Active Learning of SVDD Hyperparameter Values
This work addresses a critical bottleneck in outlier detection for practitioners by offering a more reliable and automated alternative to existing heuristic hyperparameter selection methods, though it is incremental as it builds on kernel alignment and active learning concepts.
The paper tackles the problem of selecting hyperparameter values for Support Vector Data Description (SVDD) in outlier detection, which is currently addressed by heuristic methods with unclear conditions. The proposed LAMA method provides principled, evidence-based estimates for both SVDD hyperparameters, outperforming state-of-the-art competitors in experiments and achieving results close to the empirical upper bound in several cases.
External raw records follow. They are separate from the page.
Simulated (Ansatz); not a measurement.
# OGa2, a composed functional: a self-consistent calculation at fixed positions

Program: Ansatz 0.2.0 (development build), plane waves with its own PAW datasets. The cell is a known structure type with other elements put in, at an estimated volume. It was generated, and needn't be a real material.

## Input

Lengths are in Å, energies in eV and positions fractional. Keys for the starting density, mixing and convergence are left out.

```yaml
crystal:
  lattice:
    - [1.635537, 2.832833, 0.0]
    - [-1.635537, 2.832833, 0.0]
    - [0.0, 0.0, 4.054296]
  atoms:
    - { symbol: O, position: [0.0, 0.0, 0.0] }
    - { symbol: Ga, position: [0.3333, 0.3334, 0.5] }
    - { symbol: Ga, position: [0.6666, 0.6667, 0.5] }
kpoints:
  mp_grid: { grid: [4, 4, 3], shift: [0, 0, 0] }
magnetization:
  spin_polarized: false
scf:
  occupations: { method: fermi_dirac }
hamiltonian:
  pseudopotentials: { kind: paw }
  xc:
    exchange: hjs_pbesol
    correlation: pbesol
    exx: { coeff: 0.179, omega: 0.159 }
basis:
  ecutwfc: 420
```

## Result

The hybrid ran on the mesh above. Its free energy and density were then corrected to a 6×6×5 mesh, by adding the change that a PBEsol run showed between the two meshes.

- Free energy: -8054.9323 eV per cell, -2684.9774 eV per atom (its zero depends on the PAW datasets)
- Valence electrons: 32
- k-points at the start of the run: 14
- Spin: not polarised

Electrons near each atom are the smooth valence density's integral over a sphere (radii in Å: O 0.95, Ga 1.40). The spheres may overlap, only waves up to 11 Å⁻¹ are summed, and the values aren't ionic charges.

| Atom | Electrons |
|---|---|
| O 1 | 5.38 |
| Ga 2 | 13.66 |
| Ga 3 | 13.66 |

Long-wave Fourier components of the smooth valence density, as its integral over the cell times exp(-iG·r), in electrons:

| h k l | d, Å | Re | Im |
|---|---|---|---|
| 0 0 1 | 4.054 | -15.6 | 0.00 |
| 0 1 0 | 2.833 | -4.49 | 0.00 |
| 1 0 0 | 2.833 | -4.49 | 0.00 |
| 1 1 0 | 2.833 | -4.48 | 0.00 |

Support Vector Data Description is a popular method for outlier detection. However, its usefulness largely depends on selecting good hyperparameter values -- a difficult problem that has received significant attention in literature. Existing methods to estimate hyperparameter values are purely heuristic, and the conditions under which they work well are unclear. In this article, we propose LAMA (Local Active Min-Max Alignment), the first principled approach to estimate SVDD hyperparameter values by active learning. The core idea bases on kernel alignment, which we adapt to active learning with small sample sizes. In contrast to many existing approaches, LAMA provides estimates for both SVDD hyperparameters. These estimates are evidence-based, i.e., rely on actual class labels, and come with a quality score. This eliminates the need for manual validation, an issue with current heuristics. LAMA outperforms state-of-the-art competitors in extensive experiments on real-world data. In several cases, LAMA even yields results close to the empirical upper bound.